Saturday, February 11, 2006

Papers & Politics

On a mission to impart some personal responsibility, my son has had a job delivering papers for more than a year now; a job which I must help with, and one that becomes decided more difficult this time of year.

In the winter I begin to think that my neighborhood longs to be part of the third world*. Despite the fact that it's a rather urban suburb of Cleveland, we have very few street lights (none with the exception of two thoroughfares), and the citizens make up for this by not having A) Outside lights or B) Addresses on the outside of the house. When we go to deliver to house in the winter time and we're hunting for addresses, we see this:

Or even better yet, since the little old ladies who do turn on the outside lights abhor ladders or step stools of any kind, their exterior lamps will be mounted right at eye level so that you'll see this:

What I'm left is going down the street with a huge flashlight and shining it in at houses.

The whole operation is aggravating. Without tips, the carriers get paid less than minimum wage (not counting in my and my wife's 'volunteer time'), and not surprisingly the paper has to hire people whose full time job is to find carriers to deliver the paper. One would think that the newspaper business would be making a beeline for the internet, but there they run into two problems. First, they've squeezed every red cent that's possible out of their existing distribution mechanism, and no doubt charging for the paper on the net is a costly proposition. Secondly, 75% of the customers are easily more older than 65 years and wouldn't be able to check there news unless their grandkids came over to help.

Couple that with the fact that the locals are now owned by the same people who own the Plain Dealer, which may be the worst municipal paper in Ohio, and it's not a strong recipe for success.
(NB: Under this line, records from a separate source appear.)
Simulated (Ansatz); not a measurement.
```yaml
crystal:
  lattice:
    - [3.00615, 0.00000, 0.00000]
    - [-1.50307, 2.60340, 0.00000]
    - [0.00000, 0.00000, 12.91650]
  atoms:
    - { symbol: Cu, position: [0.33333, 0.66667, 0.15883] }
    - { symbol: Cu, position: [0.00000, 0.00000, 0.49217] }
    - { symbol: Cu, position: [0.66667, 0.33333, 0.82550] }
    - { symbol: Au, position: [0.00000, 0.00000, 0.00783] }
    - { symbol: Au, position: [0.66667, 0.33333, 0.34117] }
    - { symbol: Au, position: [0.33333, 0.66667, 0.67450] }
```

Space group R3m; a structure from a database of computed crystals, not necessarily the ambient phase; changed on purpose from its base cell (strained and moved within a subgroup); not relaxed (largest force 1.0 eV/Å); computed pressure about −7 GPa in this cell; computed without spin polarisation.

*(Not that being part of the third world is all that unusual in northeast Ohio, there's more than a few areas where that would be a step up. That reminds me of a sales conference call I was on that involved myself and three other people from the company in question. Two of the people were from god-knows-where, but the third person was local to Cleveland. When I mentioned I was from Cincinnati, her tone changed completely - I was her enemy. As I could tell it was related to left wing jealousy since southwest Ohio elects conservatives and is (comparably) prosperous while northeast Ohio elects left wing kooks and is chronically depressed, notice a pattern? I was able to derive this when her coworkers pressed her for the differences and she stumbled to keep from saying.)